Scrum is a popular agile framework for developing a product with the right features and the right technologies. Unfortunately, it does not state the prerequisites for kicking off a Scrum project and for starting the first sprint. As a consequence, I find it not uncommon that product managers and product owners are unsure about the work they should do prior to the first sprint. This post offers a checklist to help you do the right upfront product management work.
The Essential Upfront Product Management Work
Scrum is agnostic about the work that has to be done before you can create an initial product backlog and run the first sprint, be it for a brand-new product or for an existing one that you have just taken on. In fact, it doesn’t make any recommendations. But this does not mean, of course, that you don’t have to or should not do any work before you move into Scrum and kickoff the first sprint. As the product owner, you should do just enough work to have the following artefacts in place and be able to answer the following questions:
|Artefacts||Questions to Address|
|Valid Product Strategy|
|Valid Business Model|
|Realistic Product Roadmap|
The items in the table above form a checklist to help you assess if you are ready to apply Scrum. You may have to tailor the checklist to you specific needs. For an in-house product, a valid business model is typically less applicable than for a commercial one, for instance. Similarly, if you build a product for a client then the strategy should address the client’s business goals rather than yours.

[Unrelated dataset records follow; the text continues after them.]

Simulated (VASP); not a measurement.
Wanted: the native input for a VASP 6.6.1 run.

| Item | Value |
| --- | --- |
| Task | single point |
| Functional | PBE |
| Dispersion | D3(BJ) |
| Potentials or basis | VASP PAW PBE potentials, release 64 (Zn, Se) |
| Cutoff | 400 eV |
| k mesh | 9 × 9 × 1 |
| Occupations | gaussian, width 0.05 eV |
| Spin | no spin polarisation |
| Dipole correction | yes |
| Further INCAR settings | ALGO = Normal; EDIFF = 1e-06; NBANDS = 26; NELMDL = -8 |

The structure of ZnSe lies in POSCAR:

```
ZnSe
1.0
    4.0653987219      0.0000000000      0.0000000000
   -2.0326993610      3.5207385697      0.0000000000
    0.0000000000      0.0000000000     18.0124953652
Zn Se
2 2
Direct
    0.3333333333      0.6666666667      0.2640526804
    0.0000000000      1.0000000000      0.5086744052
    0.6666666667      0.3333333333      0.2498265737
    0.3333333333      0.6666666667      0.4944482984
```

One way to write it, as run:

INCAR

You can use choose from a range of tools to capture the answers to the questions above. For instance, my Product Vision Board describes the vision and the strategy, Alexander Osterwalder’s Business Model Canvas defines the business model, my GO Roadmap captures the product roadmap, and my persona template helps you describe the personas. The point is not to use a specific tool but to ask the right questions and to answer them effectively. To put it differently, if you struggle with the questions then a tool alone is unlikely to help you.
Vision and Strategy Take Priority
Of the four artefacts listed above, the vision and the product strategy are particularly crucial. You should hence pay particular attention to them and create them first. Here is why:
If you don’t have a shared vision, then you lack an overarching goal and a reason for creating the product. You will consequently struggle to motivate, guide, and align the stakeholders.
If you don’t know who the customers and the users are and why they would buy and use your product, then you cannot make informed decisions about the user experience and the product features. Imagine writing a user story without knowing who the user is. You would have to speculate and dream up the story.
What’s more, collecting meaningful feedback becomes virtually impossible, as you are likely to ask the wrong people and receive unhelpful feedback. This would cause you to draw the wrong conclusions and make the wrong changes to your product; or you would conclude that the users don’t have a clue, that you should ignore their input, and that you know what’s best for them anyway. Neither approach maximises the chances of creating a successful product.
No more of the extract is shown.